Luxical — lexical dense embeddings

Fast lexical embeddings built on token counts, TF–IDF, and compact sparse‑to‑dense MLPs.

Read the full story in our blog post.

⏩ For the Quickest Start, check out our Luxical One model on HuggingFace.

⚠️ NOTE: No Planned Active Maintainance ⚠️

This GitHub repository is made available for reproducibility and the advancement of scientific research into fast text embedding methods. At DatologyAI we are proudly comitted to our customers, which unfortunately limits the time we have to actively monitor this repository, accept PRs, or otherwise maintain this project.

Quick Start

Installation

pip install luxical

We currently support MacOS and Linux and Python versions 3.11, 3.12, and 3.13. These limitations are due to the inclusion of complied Rust extension code via the included arrow-tokenize package.

Using HuggingFace `transformers` integration

We have a basic HuggingFace integration that supports inference only. This integration still requires the luxical package.

from pathlib import Path

from transformers import AutoModel

# Load from the Huggingface Hub.
hub_model = AutoModel.from_pretrained("datologyai/luxical-one", trust_remote_code=True)

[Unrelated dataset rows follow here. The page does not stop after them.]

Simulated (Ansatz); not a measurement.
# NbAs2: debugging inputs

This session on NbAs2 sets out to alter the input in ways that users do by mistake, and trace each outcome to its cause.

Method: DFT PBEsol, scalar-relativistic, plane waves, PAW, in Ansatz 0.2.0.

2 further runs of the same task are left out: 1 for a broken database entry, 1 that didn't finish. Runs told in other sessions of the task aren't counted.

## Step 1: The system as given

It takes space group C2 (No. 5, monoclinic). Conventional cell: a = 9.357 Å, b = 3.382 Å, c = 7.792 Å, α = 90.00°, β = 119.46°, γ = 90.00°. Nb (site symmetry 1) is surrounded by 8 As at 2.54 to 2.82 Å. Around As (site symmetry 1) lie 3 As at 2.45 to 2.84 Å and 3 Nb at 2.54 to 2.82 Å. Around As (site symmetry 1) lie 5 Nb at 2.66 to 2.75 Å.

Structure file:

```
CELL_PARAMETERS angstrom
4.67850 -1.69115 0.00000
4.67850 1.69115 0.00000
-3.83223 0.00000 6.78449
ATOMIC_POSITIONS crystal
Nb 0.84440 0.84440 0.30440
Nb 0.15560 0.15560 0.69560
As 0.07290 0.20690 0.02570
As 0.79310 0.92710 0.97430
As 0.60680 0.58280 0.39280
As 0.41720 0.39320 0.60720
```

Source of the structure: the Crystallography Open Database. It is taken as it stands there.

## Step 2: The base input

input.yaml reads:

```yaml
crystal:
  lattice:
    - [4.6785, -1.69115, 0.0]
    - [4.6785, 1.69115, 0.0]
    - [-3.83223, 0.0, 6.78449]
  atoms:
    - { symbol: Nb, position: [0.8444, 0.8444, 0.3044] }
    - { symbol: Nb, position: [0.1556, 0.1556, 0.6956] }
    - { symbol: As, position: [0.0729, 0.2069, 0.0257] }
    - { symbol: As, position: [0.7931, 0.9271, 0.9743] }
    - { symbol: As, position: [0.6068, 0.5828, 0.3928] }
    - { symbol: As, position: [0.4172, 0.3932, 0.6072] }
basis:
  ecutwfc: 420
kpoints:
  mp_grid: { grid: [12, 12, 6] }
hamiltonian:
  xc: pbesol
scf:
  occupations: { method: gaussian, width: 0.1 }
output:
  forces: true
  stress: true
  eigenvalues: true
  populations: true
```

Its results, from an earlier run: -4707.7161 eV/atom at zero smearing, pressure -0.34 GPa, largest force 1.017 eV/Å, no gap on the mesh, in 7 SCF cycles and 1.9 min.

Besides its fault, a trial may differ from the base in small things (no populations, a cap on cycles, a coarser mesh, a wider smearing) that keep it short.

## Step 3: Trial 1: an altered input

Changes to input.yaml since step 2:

# Load from a local export directory.
local_dir = Path("~/Downloads/luxical_one_hf").expanduser()
local_model = AutoModel.from_pretrained(local_dir, trust_remote_code=True)

# Embed.
emb = local_model(["Luxical integrates with Huggingface."]).embeddings

Using the native `luxical` package APIs

from pathlib import Path

import luxical.embedder
import luxical.misc_utils

local_dir = Path("~/Downloads/luxical_one.npz").expanduser()
embedder = luxical.embedder.Embedder.load(str(model_local_path))
emb = embedder(["Luxical goes", "very fast"], progress_bars=True)


# EXTRA
# Luxical models typically experience no quality degradation from uint8 quantization.
# Additionally, file-formats supporting dictionary-encoding-based compression
# (e.g. Parquet) may automatically compress roundtrip-quantized data by 4x.
emb_uint8 = luxical.misc_utils.fast_8bit_uniform_scalar_quantize(emb, limit=0.5)
emb_roundtrip = luxical.misc_utils.dequantize_8bit_uniform_scalar_quantized(
    emb_uint8, limit=0.5
)

# EXTRA
# Luxical ships with helper methods to integrate with pyarrow.
import pyarrow as pa
import pyarrow.parquet as pq

emb_pyarrow = luxical.misc_utils.numpy_ndarray_to_pyarrow_fixed_size_list_array(
    emb_roundtrip
)
emb_table = pa.table(
    {
        "document_id": ["doc_1", "doc_2"],
        "embedding": emb_pyarrow,
    }
)
pq.write_table(emb_table, "fast_and_small_embeddings.parquet")

Architecture Notes

Lexical + Dense

Luxical uses lexical (word-based) features. To do this, it tokenizes input text and constructs a Term Frequency (TF) representation over the tokens (aka a "bag of words" featurization). It then applies an Inverse Document Frequency (IDF) scaling and L2 normalization to produce a sparse unit vector.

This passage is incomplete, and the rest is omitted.